Flushing ice cream team takes first place at Vendy Awards
Photo courtesy Itizy
By Joe Anuta

A pair of Flushing food truck owners took home best dessert in the citywide Vendy Awards.

The Itizy Ice Cream Truck licked the competition at this year’s event, where judges and more than 1,000 hungry patrons crowned the city’s best mobile food carts Sept. 7.

“We’re honored to win. It’s like the Oscars for food trucks,” said Kenneth Chen, who runs the four-wheeled operation with his business partner, Ann Yu. “It is a really big award.”

Itizy serves up a variety of unique and truly homemade ice cream treats like hazelnut with chocolate crunch bites, Belgium dark chocolate or toasted banana. They buy their milk and cream from farmers upstate — sometimes getting their own dedicated cow — and thicken their decadent creations with eggs instead of processed chemicals.

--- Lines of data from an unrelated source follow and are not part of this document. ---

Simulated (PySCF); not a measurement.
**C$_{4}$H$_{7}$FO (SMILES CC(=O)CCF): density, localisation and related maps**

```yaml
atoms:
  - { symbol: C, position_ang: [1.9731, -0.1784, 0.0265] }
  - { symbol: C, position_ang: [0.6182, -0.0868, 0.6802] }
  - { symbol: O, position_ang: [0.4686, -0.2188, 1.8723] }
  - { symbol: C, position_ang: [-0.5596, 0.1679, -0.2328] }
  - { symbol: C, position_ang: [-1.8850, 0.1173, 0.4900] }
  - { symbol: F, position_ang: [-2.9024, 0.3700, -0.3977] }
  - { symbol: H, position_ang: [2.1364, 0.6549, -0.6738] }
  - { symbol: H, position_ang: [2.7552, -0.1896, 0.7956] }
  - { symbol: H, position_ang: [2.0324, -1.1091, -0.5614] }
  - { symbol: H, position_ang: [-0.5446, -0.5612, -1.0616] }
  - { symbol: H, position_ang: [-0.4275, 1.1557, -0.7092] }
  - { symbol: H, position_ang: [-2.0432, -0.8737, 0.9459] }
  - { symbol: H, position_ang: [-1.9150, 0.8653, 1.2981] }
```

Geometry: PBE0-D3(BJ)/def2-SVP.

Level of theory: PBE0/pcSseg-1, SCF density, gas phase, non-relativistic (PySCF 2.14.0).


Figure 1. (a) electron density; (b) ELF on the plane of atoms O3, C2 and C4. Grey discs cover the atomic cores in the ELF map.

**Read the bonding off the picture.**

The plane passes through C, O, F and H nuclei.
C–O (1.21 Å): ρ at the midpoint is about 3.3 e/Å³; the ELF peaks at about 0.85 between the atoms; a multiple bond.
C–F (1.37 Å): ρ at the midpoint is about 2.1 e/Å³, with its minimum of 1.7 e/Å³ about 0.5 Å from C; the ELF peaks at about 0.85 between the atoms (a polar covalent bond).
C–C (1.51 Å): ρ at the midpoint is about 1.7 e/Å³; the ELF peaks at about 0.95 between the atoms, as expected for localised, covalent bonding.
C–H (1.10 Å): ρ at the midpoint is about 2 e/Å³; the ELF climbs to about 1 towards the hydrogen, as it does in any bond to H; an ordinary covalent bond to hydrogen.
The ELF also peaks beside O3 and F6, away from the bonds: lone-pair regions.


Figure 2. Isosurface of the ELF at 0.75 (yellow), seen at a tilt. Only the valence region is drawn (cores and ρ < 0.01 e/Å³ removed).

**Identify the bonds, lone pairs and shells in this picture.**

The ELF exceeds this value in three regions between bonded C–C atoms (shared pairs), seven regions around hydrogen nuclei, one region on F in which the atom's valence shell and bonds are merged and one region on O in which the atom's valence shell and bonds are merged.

The pair only rolled out the operation last year, and soon afterward won the Queens Economic Development Corp.’s Queens StartUP! Business Plan Competition before going on to capture the Vendy’s Best Dessert Award earlier this month.

“There are a lot of really popular trucks out there who got accepted to the Vendy’s and haven’t won,” said a humbled Chen.

But it was no easy task to get to the finish line.

The road to the winner’s circle started when the Vendy competition accepted public nominations for the best food trucks throughout the five boroughs. Itizy’s strong following naturally stepped up to the plate to get them into the contest. After the slate on nominees had been chosen, the food vendors all congregated on competition day to try and wow judges and anyone lucky enough to score a ticket to the event.

“It was definitely very challenging, just because of the volume of people,” Chen said.

He and Yu had to fortify their usual work force with family and friends to sling their treats as fast as possible over a four-hour period, when the line never dipped under 40 people.

The Vendy Awards is run by the nonprofit Urban Justice Center’s Street Vendor Project, which seeks to help struggling street vendors navigate increasing city red tape and educate entrepreneurs about their legal rights.

As the weather gets colder, the Itizy Ice Cream Truck will probably wind down operations ahead of winter, when Chen and Yu will take a much-needed vacation and strategize on expanding the business.

Options could include wholesale or catering, but whatever the duo think up, ice cream lovers can be sure they have not heard the last of Itizy.